Two large arrays of solar panels sit atop Cape Air buildings beside the Barnstable Municipal Airport in Hyannis, pioneering projects in decentralized, renewable energy.
Cape Air’s headquarters now generates as much electricity as it uses on an annual basis, made possible not just by solar panels but by an aggressive effort to renovate, insulate, and “green” the buildings. Employee incentives also are offered by the company to use less electricity at home; every employee has been given three energy-saving light bulbs, and the remarkable truth is that if each of them replaces an old-fashioned light bulb four hours a day, the savings equal the amount of electricity created by the solar panels on the hangar’s roof.
The company also has invested in engine modifications for its fleet of 70-plus planes, saving hundreds of thousands of gallons of fuel while optimizing safe operations. These and other innovations have earned Cape Air an EPA award for environmental initiatives.
In his first term in the Senate, Dan strongly supported successful efforts to raise the net metering cap, a guaranteed increase in the amount of electricity generated from homes and businesses that utilities must accept and credit. This helps ensure that new solar and wind projects will have necessary financial incentives.
He also has expressed strong concern about the operation and future of the Pilgrim Nuclear Power Station in Plymouth. While the risk of accident is low, the impact of an event would be catastrophic. He urged the Nuclear Regulatory Commission not to re-license the 40-year-old plant for another 20 years until ongoing concerns about spent fuel rod storage, evacuation planning for the Cape and Islands, and aging infrastructure are addressed. Utility officials indicate that electricity generated by Pilgrim is not necessary to supply the region’s needs; Dan believes that we should see nuclear power as a bridge technology with a finite lifespan, and begin planning a transition for approximately 600 workers at the plant to new jobs as we move to shut down the facility.

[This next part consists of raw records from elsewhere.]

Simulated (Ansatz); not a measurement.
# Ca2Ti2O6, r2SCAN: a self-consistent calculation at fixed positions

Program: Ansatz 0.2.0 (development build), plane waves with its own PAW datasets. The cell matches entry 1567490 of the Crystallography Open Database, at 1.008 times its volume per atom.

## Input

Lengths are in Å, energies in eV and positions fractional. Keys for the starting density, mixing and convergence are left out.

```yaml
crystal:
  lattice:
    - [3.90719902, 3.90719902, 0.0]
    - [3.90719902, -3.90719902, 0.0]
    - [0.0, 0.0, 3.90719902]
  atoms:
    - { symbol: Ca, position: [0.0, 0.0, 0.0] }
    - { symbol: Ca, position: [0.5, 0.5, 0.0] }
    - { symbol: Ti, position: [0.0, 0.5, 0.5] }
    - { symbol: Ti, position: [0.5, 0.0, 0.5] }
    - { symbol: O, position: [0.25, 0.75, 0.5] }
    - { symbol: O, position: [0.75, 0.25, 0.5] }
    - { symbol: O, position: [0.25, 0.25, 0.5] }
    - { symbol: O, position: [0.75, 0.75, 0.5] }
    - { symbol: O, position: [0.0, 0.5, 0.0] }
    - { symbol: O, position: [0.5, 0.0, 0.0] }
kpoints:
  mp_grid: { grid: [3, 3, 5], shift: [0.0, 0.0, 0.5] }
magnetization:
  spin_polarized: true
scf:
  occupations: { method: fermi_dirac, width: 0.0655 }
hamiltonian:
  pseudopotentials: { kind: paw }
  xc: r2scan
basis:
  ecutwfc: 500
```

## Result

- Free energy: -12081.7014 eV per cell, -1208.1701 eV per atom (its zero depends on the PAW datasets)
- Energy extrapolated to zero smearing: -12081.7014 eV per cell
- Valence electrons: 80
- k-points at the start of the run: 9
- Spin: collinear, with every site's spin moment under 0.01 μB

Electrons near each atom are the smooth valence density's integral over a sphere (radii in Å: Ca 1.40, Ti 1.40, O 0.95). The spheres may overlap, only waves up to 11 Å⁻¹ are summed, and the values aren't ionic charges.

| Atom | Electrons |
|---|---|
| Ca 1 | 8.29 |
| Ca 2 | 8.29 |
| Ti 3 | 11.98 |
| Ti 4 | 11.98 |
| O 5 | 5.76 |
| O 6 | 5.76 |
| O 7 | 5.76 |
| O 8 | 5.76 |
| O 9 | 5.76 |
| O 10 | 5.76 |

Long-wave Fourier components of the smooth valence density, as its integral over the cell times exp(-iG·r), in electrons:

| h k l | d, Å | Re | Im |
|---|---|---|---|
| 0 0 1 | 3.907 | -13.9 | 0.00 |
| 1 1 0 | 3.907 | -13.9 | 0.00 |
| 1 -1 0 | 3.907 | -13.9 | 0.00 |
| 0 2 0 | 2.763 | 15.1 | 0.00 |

Big picture, energy production, distribution and consumption need to be driven by public interest rather than investor prerogatives and short-term profit. Distributed solar power is an example of a community-rooted model of energy production that also drives job creation and small business growth. Major offshore wind development (much farther offshore than the Cape Wind project) is now in the planning stages – state and federal estimates say that a single potential wind farm area roughly 20 miles off the coast could produce enough electricity to power 1.7 million Massachusetts homes, with minimal visual impact and little if any harm to commercial fishing. The process to decide who develops this resource needs to give priority to companies locally owned and community focused.
Given that our utilities are mainly investor-owned, the appropriate regulatory role is to insist that public interest remains a primary objective, both in terms of fair rates and corporate responsiveness. From boardroom to executive offices to storm response, investor-owned utilities need to be held accountable. Dan has suggested, not really joking, that CEOs of our public utilities should accept salaries identical to the salary of the President of the United States, then take the difference between that, and what they make now, and hire additional frontline crews and workers to serve our communities.
During his first campaign, Dan established a goal for the Cape and Islands to be electricity-neutral in 20 years – the region should generate as much electricity as it consumes, using solar, wind, smart renovation and conservation. He believes we can build on the excellent work done by the Patrick administration and fulfill a similar goal for the Commonwealth.